In the “Once upon a time” story, warnings foreshadowed what could occur when little girls and boys chose to go deep into the dark, eerie woods or talk to strange people on footpaths. Such memorable events described curses, or the immutable outcome of meeting a witch, werewolf, or other creature seeking the chance to enslave, harm, or gobble someone, anyone, up! Most stories labeled as fairytales aren’t your average happily-ever-after, where ordinary girls marry the prince and live in the great castle forevermore. Although children grow up reading the same stories as their parents and grandparents, and never forgetting them, either, the shocking tales were initially intended for adults—and for a good reason!
Little Red Riding Hood
Before the words come to life on a page, they begin as oral traditions, as one person takes a story to another town and retells it. Throughout the world, the wolf has been symbolic. American children connected it to evil, while Italian stories regarded the wolf as a good, loyal protector.
In the 11th Century, a Belgian poet wrote about a red-caped girl who encountered a wolf. French writer Charles Perrault, the author of Mother Goose Tales, first published the story. Its theme delved into cannibalism and pedophilia. Did we ever inquire how the wolf consumed grandma? Thankfully, contemporary publications did not describe how her flesh arrived in the pantry while her blood settled in wine bottles. Oh my! Red did, in fact, have a conversation with the wolf. Each time he made her discard an article of clothing, she’d ask, “What do you want me to do with my apron, or petticoat, or….?” His response was, “Throw it on the fire; you won’t need it anymore.” Then, she climbed into the bed.

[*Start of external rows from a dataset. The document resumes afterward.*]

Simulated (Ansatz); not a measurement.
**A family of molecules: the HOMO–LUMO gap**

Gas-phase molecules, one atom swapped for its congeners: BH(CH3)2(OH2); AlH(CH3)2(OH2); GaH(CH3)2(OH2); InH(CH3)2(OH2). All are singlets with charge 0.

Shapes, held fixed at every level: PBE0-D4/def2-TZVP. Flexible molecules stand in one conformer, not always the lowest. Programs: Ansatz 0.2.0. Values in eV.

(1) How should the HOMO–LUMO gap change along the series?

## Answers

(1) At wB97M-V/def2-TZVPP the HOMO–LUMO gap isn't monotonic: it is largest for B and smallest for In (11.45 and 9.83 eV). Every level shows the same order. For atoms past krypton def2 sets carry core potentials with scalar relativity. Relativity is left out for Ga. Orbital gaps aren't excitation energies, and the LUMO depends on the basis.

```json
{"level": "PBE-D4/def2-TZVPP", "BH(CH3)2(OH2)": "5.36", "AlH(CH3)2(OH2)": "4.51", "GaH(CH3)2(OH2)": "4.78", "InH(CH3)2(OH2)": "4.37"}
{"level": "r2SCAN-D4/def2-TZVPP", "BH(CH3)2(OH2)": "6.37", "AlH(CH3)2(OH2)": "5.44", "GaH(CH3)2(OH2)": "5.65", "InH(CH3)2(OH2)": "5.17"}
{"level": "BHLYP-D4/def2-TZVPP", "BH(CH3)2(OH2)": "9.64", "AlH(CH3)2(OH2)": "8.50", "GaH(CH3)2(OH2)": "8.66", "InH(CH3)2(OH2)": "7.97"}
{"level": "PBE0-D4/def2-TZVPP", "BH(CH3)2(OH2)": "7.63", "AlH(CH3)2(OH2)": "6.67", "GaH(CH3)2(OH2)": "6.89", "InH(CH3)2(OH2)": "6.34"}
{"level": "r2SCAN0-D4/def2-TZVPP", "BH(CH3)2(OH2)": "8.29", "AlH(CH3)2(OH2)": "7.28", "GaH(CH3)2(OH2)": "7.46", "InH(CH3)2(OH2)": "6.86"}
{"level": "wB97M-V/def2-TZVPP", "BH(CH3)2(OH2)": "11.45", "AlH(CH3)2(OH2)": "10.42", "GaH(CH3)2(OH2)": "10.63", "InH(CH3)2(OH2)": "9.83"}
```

Patterns are evident throughout the themes of fairytales, connecting starvation to cannibalism or murder. In the 14th century, many parents could not feed their children and decided to send them into the woods, sell them for livestock or money, or kill them. The stepmother often described through villainous acts is a jealous woman who often hurts the step-children through abuse or murder.
Readers may not recognize the title, but the story is familiar. There was Histoire de Troilus et de Zellandine in the 1300s and, and Sun, Moon,Talia in 1636. In the traditional tale, a king finds the sleeping girl and, overwhelmed by her beauty, rapes her. It is unknown whether the two children wandered into her rooms or resulted from pregnancy. Once the fragment, sucked from its location, is removed, the king becomes angry that his Sleeping Beauty awakes. Tensions increase as the king’s wife arranges three deaths, two by stew pot and the other by burning. But, of course, it doesn’t happen. Despite the brutal acts and intentionally murderous behavior, the stepmother dies, and the king lives happily ever after with Sleeping Beauty and their two children; yet, readers are left wondering whether Talia ever forgave him, and found happiness, too?
The Little Mermaid
Remember Ariel, the adventure-seeking mermaid, who was curious to know about the land of men? Before Walt Disney’s animated movie in 1989, Hans Christian Andersen, a Danish writer, published the story in 1837. The girl without a name did not jump and leap, thrilled with her new land legs, but hobbled with each step in excruciating pain. She, like so many other heroines, makes a promise at the cost of her life. Rather than kill the prince, she chooses to die. In return for the selfless act, she is rewarded with 300 years to earn her soul and a chance for heaven. A far cry from the redheaded beauty who marries a prince and lives out her dream on land!
Once upon a time, Cinderella’s sister did indeed cut off her toes to squeeze into a glass slipper, and Snow White’s evil stepmother burned to death at her wedding. Yes, there are warnings to heed, and real monsters in the world. A cheer of gratitude goes to the protagonist, who lives another day and hopes that evil acts will stop. We know there are more significant threats to humanity than any creature described in a book labeled “fairy tales.” But through all stories, we reiterate to children the lessons of awareness when walking, making eye contact, or speaking to strangers, assuring a life of happily-ever-after!